Reading “Going After Gore” in the current Vanity Fair, another reminder of the disaster that befell the nation in November, 2000 and the media's share of the blame, prompts a re-posting of this what-if from last December:
As Al Gore faces his final years in the White House, history will view his two terms as disappointing.
After a razor-thin victory over George Bush in 2000, the new President was ultra-cautious.
Republicans labeled him “Al Bore” for failing to pursue a muscular foreign policy and for endless consultations with UN members, NATO allies, even potential adversaries such as North Korea and Iran.
Then he overreacted to such criticism, using an intelligence report in August, 2001, as pretext for striking defenseless camps in Afghanistan and Pakistan, arousing protests throughout the Middle East over the death of a populist leader, Osama bin Laden, and his followers.
Even more controversial was Gore’s expulsion of fifteen visitors from our ally, Saudi Arabia, for what Rush Limbaugh sarcastically termed “the heinous crime of taking flying lessons.”
The furor drove oil prices to $30 a barrel, with public protest bringing the President’s approval ratings down to 50 percent.
After that, Gore reverted to consensus by pushing for UN inspections in Iraq for weapons of mass destruction, which were never found. This diplomatic waffling, critics claim, diminished the U.S.’s standing in the world.
On the domestic front, the President refused to stimulate the economy with tax cuts, despite an ongoing budget surplus, and pushed for crippling limits on industrial emissions to reduce the so-called greenhouse effect.
Despite such gaffes, Gore narrowly won reelection in 2004 by reverting to Bill Clinton’s ploy of “It’s the economy, stupid.” His opponent, Steve Forbes, never managed to stir voters with his proposal of a flat income tax.
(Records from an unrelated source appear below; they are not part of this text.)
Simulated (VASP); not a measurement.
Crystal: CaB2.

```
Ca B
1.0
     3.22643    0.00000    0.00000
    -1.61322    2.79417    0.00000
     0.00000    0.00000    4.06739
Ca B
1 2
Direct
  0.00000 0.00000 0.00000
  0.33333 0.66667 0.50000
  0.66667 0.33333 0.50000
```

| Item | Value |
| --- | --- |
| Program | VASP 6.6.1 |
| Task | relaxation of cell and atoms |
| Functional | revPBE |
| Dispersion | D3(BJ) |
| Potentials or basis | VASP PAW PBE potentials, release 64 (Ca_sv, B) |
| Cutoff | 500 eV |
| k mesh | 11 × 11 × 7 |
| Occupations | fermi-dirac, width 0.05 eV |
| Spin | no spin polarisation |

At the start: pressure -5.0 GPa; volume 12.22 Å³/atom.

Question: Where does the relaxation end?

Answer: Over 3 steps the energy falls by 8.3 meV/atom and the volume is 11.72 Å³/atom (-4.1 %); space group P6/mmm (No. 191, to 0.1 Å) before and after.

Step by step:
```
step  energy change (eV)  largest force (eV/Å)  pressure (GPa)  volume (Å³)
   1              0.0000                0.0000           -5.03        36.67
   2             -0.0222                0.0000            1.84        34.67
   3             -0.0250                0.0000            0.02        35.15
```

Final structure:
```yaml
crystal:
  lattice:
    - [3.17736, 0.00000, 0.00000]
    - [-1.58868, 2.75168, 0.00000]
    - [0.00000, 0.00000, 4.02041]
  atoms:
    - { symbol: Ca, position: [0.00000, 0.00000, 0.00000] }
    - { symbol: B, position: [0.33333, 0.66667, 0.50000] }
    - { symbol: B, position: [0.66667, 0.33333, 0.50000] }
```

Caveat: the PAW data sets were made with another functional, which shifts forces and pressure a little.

As 2008 approaches, the blandness of the Gore years may end. Vice-President Joe Lieberman, with a lock on the Democratic nomination, favors an aggressive American stance in the world. He will likely face George W. Bush, who claims Gore's election sent the country into a downward spiral.
A major issue will be terrorism which, relatively quiescent in eight years of diplomatic bumbling, may come to the fore again when a new President has America acting like a superpower again.
The question in 2008 will be: How do we let the rest of the world know we can no longer be pushed around?